Flex table interprets version string as a date
I am trying to load a JSON which has "version" (e.g. 2.3.1, 5.3.4) field to a Flex table, however, when I compute the keys it is interpreting these strings as date. Can someone please help with this? This is on Vertica 9.2.0
Steps to recreate:
test.json
{"id":1, "version": "5.3.4"}
{"id":2, "version": "5.5.4"}
Load this file to a flex table
create flex table test();
copy test from '/home/dbadmin/test.json' parser fjsonparser(key_separator='_');
select compute_flextable_keys('test');
select build_flextable_view('test');
select * from test_keys;
key_name|frequency|data_type_guess|
--------|---------|---------------|
id | 2|Integer |
version | 2|Date |
select * from test_view;
id|version |
--|----------|
1 |2004-05-03|
2 |2004-05-05|
Tagged:
0
Answers
The string values '5.3.4' and '5.5.4' can be implicitly coerced to DATEs:
Try temporily turing off the the EnableBetterFlexTypeGuessing parameter...
dbadmin=> SELECT current_value, default_value, description FROM configuration_parameters WHERE parameter_name = 'EnableBetterFlexTypeGuessing'; current_value | default_value | description ---------------+---------------+------------------------------------------------------------------- 0 | 1 | When computing flex table keys, attempt to guess non-string types (1 row) dbadmin=> SELECT set_config_parameter('EnableBetterFlexTypeGuessing', 0); set_config_parameter ---------------------------- Parameter set successfully (1 row) dbadmin=> CREATE FLEX TABLE test(); CREATE TABLE dbadmin=> \! cat /home/dbadmin/test.json {"id":1, "version": "5.3.4"} {"id":2, "version": "5.5.4"} dbadmin=> COPY test FROM '/home/dbadmin/test.json' PARSER fjsonparser(); Rows Loaded ------------- 2 (1 row) dbadmin=> SELECT compute_flextable_keys_and_build_view('test'); compute_flextable_keys_and_build_view ---------------------------------------------------------------------------------------------- Please see public.test_keys for updated keys The view public.test_view is ready for querying (1 row) dbadmin=> \dv public.test_view List of View Fields Schema | View | Column | Type | Size --------+-----------+---------+-------------+------ public | test_view | id | varchar(20) | 20 public | test_view | version | varchar(20) | 20 (2 rows) dbadmin=> SELECT set_config_parameter('EnableBetterFlexTypeGuessing', 1); set_config_parameter ---------------------------- Parameter set successfully (1 row)See:
https://www.vertica.com/docs/9.3.x/HTML/Content/Authoring/FlexTables/SettingFlexTableParameters.htm
Or, you can also simply create your own view The actual data in the FLEX table is what you loaded. It's the view that's doing the data type coercion!

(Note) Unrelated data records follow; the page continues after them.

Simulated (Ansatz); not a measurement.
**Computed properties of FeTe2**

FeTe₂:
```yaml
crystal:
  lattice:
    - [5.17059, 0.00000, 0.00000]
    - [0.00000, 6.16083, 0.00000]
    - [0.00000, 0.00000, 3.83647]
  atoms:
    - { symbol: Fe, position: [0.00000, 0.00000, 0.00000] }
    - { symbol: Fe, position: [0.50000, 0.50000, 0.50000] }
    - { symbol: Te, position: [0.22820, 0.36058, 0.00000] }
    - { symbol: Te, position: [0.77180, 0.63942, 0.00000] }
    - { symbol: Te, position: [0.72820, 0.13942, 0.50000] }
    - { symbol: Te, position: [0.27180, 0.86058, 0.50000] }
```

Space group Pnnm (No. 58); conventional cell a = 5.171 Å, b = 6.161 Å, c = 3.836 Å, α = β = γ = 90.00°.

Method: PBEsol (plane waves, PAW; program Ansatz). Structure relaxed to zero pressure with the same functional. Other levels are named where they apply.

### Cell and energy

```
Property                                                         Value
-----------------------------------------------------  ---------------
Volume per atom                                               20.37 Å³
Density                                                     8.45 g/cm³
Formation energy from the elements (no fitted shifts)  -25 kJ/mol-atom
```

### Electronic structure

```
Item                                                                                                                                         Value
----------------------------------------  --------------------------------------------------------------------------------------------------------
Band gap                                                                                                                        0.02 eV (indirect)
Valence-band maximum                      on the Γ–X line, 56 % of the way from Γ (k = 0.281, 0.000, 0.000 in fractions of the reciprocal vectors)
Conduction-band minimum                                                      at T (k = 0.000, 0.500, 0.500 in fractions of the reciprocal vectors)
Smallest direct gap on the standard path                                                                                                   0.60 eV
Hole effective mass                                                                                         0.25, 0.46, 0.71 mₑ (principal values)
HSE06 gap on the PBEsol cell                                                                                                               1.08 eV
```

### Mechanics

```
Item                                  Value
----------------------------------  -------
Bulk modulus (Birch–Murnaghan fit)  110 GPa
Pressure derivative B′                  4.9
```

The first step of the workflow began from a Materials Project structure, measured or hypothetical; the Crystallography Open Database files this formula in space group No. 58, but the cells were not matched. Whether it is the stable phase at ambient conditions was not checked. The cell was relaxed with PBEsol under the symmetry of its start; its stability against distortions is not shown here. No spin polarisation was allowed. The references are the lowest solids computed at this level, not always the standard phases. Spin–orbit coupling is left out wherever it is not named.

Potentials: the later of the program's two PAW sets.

dbadmin=> DROP TABLE test; DROP TABLE dbadmin=> CREATE FLEX TABLE test(); CREATE TABLE dbadmin=> COPY test FROM '/home/dbadmin/test.json' PARSER fjsonparser(); Rows Loaded ------------- 2 (1 row) dbadmin=> SELECT compute_flextable_keys_and_build_view('test'); compute_flextable_keys_and_build_view ---------------------------------------------------------------------------------------------- Please see public.test_keys for updated keys The view public.test_view is ready for querying (1 row) dbadmin=> SELECT view_definition FROM views WHERE table_name = 'test_view'; view_definition ---------------------------------------------------- SELECT id::!int8, version::!Date FROM public.test; (1 row) dbadmin=> CREATE OR REPLACE VIEW public.test_view AS SELECT id::!int8, version::!Varchar FROM public.test; CREATE VIEW dbadmin=> SELECT * FROM public.test_view; id | version ----+--------- 1 | 5.3.4 2 | 5.5.4 (2 rows)Thanks for the detailed response Jim.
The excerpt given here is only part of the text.